Buying a tenanted property – what you need to know

Tuesday, 5th Sep 2017

At first thought, buying a tenanted property may appear to be an advantage. However, acquiring an investment property that’s already tenanted can pose a number of problems. So what do investors need to be aware of?

There are a number of benefits to having tenants in place. Firstly, you’ll likely save money from having to pay letting fees if you use a professional property manager. You’ll also save on advertising costs associated with finding a tenant.

If you decide to manage the property yourself (which we advise clients against) you’ll save yourself time – no need to vet applications and choose a tenant.

One of the biggest advantages though is that you’ll start to receive rental income immediately, as your property won’t be sitting vacant. This is helpful when you’ve first acquired a property, as cash flow can be constricted with additional associated costs such as insurances and rates.

However, while these aspects are beneficial, there are also a number of potential drawbacks that investors need to consider.

  1. Are they good tenants?

    It’s important to ask the selling agent or property manager about the tenant’s history:

    • Who is living in the house?
    • What do they do for work?
    • Do they have a good track record of paying the rent on time?
    • Do they take care of the property?

    If the tenants are sub-standard, they may consistently miss rental repayments and may fail to maintain the property, or worse, they could trash it.

  2. What’s in the lease agreement?

    The terms of the lease agreement may be highly favourable to the tenants, so it’s important you know:

    • The amount of bond held
    • How much the tenant pays in rent each week (it may be under-priced)
    • How often inspections are scheduled
    • The length of the lease

    Review the lease agreement to ensure there are no surprises after you’ve bought the property.

  3. Are there likely to be any immediate maintenance requests?

    With a new owner, the tenant may see an opportunity to lodge their list of maintenance requests, leading to unexpected costs for you. Speak to the selling agent or the property manager to determine if there are any pending or potential maintenance requests in the near term.

  4. What are your intentions with the property?

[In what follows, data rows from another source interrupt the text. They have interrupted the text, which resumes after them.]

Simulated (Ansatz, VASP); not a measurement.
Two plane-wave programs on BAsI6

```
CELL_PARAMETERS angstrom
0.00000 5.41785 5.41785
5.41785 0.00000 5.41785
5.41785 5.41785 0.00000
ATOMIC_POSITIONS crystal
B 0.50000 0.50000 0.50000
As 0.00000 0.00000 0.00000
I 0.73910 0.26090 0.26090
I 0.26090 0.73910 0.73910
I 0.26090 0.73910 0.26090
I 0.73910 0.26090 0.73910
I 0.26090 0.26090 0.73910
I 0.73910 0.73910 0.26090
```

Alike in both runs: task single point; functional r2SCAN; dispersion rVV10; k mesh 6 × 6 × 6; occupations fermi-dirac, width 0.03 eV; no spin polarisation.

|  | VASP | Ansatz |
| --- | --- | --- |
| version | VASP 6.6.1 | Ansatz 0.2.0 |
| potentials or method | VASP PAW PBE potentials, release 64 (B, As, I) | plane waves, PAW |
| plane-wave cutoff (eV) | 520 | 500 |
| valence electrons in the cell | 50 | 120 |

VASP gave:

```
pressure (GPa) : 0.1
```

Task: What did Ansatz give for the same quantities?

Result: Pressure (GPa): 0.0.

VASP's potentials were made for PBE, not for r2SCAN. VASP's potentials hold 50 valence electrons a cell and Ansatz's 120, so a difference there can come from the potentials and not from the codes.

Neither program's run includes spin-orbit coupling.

    If you’re planning to develop the property, or want to undertake renovations, you may have to wait for the existing lease agreement to expire. This could cause complications with your plans, particularly if the tenant is on a long-term lease.

Before you buy your next investment property, ensure you review all relevant documentation, including existing lease agreements, thoroughly.

This will help ensure risks are mitigated and give you a comprehensive understanding of the associated contracts, and how these might impact your investment strategy.